Flower Topped Mini
Cupcakes
I made these cupcakes with two layers of colored cake on the
inside. I started with my basic white
cake recipe (which is shown below) and added food coloring to the layers to get
my desired colors.
To create a dual colored frosting you take a regular sized
piping bag and fill the left half with one color frosting and the right half
with the other color frosting -- this is a bit tricky and takes some practice;
don’t give up if you don’t succeed the first time.
The roses were made with a jagged toothed-tip piping
tip. Take the full frosting bag and
gently swirl in a circular motion to create a small rose head.
Recipe:
White Cake
Ingredients:
1 cup milk
2 teaspoons white vinegar
5 egg whites
2 1/4 teaspoons vanilla
3 cups sifted cake flour
2 cups sugar
1 tablespoon baking powder
1 teaspoon baking powder
3/4 teaspoon salt
2 teaspoons baking soda
12 tablespoons unsalted butter or
margarine
1 cup boiling water
Directions:
Preheat oven to 350F
1. Grease three round cake pans.
You will have to have purchased the checkerboard plastic cake device. It's
basically just a plastic divider for your cake. Yes, you can do it all by hand
-- but it's much more difficult, and you're checkerboard won't be perfect.

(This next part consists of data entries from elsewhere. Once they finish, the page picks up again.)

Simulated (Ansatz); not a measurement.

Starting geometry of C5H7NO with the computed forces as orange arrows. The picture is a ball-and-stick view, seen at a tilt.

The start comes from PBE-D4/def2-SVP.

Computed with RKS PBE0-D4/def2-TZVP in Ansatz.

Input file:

2. In a small bowl combine the milk
and vinegar (this will turn your milk into buttermilk). Allow to sit for 5
minutes, and then add the baking soda.
3. In a medium bowl lightly combine
the egg whites, a quarter cup milk, and the vanilla (and almond extract if you
are using it).
4. In a mixing bowl, combine the
dry ingredients and mix them together on low to blend.
5. Add the butter/margarine and
remaining 3/4 cup milk. Mix on low speed until dry ingredients are moistened.
Increase to medium speed and beat for 2 minutes to aerate.
6. Scrape down the sides and add a
small amount of the egg mixture, beating for 20 seconds to incorporate.
Continue in the same method twice more until all the egg mixture has been incorporated.
7. Add the boiling water. Scrape
down the sides of the bowl AND scrape the bottom of the bowl to loosen anything
stuck to it. Beat on low to incorporate then increase to high for 30 seconds.
Bake for 35-45 minutes (depending on cake size and pan used).
Photographs are © Copyright to me (or others when indicated) and are not in the public domain and may not be used on blogs, websites, or in other media without advance written permission from me.
Photographs are © Copyright to me (or others when indicated) and are not in the public domain and may not be used on blogs, websites, or in other media without advance written permission from me.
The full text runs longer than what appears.